A Grave Mistake – Alan Bennett

Akrotiri 1965 – 66

It’s twenty odd miles cross-country from Limassol to the highest point in Cyprus, Mount Olympus, 6,400 feet. Slim Hemmings had hiked it in a day, so I thought I could do it in two. I was due for repat in March ’66, so it was now or never.

I set off at dawn, spare pullovers, tinned food, Bluet stove, groundsheet, sleeping bag, etc. Things got off to a good start as I passed a line of stone houses, dogs barking, and an old woman in black hissed “Grivaass!” at me and threw a stone. It hit me on the knee, but she wasn’t in the same league as those East German shot-putters, so I hardly felt it. Then a man shouted at her and she went back indoors. (Grivas was the leader of EOKA, the terrorists/freedom fighters who ousted the British so that the Greek and Turkish factions could fight each other properly.)

I had planned to come down off the line of hills to sleep at Trimiklini, but the terrain had been rougher than expected, so I was still at 3000 feet with night coming on. A good-sized track took me into a skimpy little wood right on the top of the hill. In a clearing there was a six-feet-square hole, about waist-deep, which looked as if it had been dug as a foundation for a TV transmitter or something. Good place for me in case the wind got up. It was dark by the time I had cooked up some beef stew and climbed into my bag, fully clothed except for my boots. Hey – so this is what it’s like when you’re in your grave! Quite cosy actually – even wide enough for a bit of company!

Suddenly a disturbing thought! What if it really was a grave, dug for the victims of some Greco-Turkish squabble down in nearby Lania? What if they were bringing the bodies up right now?! I didn’t really think that this was likely, though the hole did look sort of amateurish. And I didn’t remember seeing any evidence of a machine. Then there were the spoil heaps. Waiting to be cleared away by the TV men? Or left there to cover the bodies?

I was mulling this over in the absolute silence of the night, when suddenly I heard the cough! They were coming! It seemed to be some distance away, but it was enough to get me out of my bag and booting up. I rolled my bag around the stove to muffle the clanging and decamped, fast. I dared not use my torch, but my eyes were attuned and there was starlight aplenty.

In about ten minutes I came to a pile of logs lying parallel to the track. Perfect! If I laid down behind them the murderers would never spot me. Then the cough came again, and that was when I remembered that humans weren’t the only animals that coughed. Goats, sheep, foxes – they were all at it. Especially those on sixty a day. I felt a lot calmer then, and slept well. Like a log in fact.

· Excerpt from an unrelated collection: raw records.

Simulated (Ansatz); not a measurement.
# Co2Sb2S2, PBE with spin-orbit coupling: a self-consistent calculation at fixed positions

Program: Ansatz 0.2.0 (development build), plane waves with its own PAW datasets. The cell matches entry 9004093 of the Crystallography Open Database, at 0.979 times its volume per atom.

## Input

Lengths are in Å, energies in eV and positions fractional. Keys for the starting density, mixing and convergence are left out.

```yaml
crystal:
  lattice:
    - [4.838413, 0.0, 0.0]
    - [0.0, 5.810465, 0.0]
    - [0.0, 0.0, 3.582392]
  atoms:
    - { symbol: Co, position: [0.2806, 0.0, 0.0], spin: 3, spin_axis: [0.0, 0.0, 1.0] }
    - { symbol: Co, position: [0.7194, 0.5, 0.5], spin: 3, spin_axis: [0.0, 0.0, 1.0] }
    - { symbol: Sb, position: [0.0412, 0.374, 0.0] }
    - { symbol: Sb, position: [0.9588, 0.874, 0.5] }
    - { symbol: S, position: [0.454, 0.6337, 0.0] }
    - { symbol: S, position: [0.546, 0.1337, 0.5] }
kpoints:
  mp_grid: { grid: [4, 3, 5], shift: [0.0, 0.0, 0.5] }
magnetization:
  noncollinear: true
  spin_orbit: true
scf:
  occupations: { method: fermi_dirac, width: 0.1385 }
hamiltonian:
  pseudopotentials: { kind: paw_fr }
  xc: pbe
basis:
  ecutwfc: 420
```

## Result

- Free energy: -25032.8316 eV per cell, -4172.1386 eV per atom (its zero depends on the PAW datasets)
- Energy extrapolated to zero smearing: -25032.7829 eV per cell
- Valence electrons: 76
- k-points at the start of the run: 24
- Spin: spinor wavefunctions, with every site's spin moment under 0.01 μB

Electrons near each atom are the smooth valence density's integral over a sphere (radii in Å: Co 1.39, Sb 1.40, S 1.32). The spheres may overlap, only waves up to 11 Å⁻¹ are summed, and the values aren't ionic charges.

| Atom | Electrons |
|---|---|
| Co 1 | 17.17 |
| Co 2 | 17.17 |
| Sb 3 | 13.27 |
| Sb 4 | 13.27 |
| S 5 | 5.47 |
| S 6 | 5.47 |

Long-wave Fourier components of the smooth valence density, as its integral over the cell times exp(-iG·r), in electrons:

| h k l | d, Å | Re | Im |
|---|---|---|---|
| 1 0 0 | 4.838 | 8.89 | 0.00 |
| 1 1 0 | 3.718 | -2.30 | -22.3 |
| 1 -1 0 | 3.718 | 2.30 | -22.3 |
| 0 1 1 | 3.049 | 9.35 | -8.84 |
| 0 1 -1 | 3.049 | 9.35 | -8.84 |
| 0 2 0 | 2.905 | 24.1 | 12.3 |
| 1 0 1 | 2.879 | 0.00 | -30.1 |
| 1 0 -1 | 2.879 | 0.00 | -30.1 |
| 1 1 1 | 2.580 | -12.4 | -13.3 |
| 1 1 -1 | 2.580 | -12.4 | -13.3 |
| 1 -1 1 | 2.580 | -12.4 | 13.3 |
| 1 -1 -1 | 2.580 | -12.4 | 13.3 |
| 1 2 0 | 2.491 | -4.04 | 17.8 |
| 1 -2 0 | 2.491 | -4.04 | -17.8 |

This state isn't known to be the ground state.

Next morning I had to lose and regain a thousand feet or so to reach Kato Amiandos where the trail to Troodos village starts. I had hiked this twice the previous month with the Team – a steep climb of nearly 2000 feet, then easing off for the last mile or so. This section was along a track cut into the steep hillside where the snow on the right hand side was drifted up against the bank, about six feet deep. It tapered off in gulleys and ridges as it swept down across the track, leaving a gap that varied between safe and dodgy before the big drop-off. Here the snow was mostly less than knee-deep, but there were a few places where I had to do a bit of ploughing to keep well clear of the drop. Festooned in pullovers and waterproofs, I had to stop now and again to prevent sweating – and to chomp on another Mars bar.

I slept at the Leave Centre in Troodos village that night – four blankets, open bag on top, and a big log fire in the grate. Logs are my friends.

In the morning, I walked the two miles up the cleared road to the top of Cyprus, then back to the village where I was lucky enough to be offered a lift to Limassol in an Army landrover. It was the mail run, against the rules to give lifts, so they told me to walk half a mile down the road so no-one would see them pick me up. Of course they drove right past me, laughing and waving, but I guessed they would be waiting for me around the next bend, and sure enough they were. Pongos aren’t so bad. (Afterword: I scanned the ‘Cyprus Times’ for reports of an altercation in the Lania area, but there was nothing. In 2016, from Lania, I looked for TV masts on my range of hills. I didn’t see any.)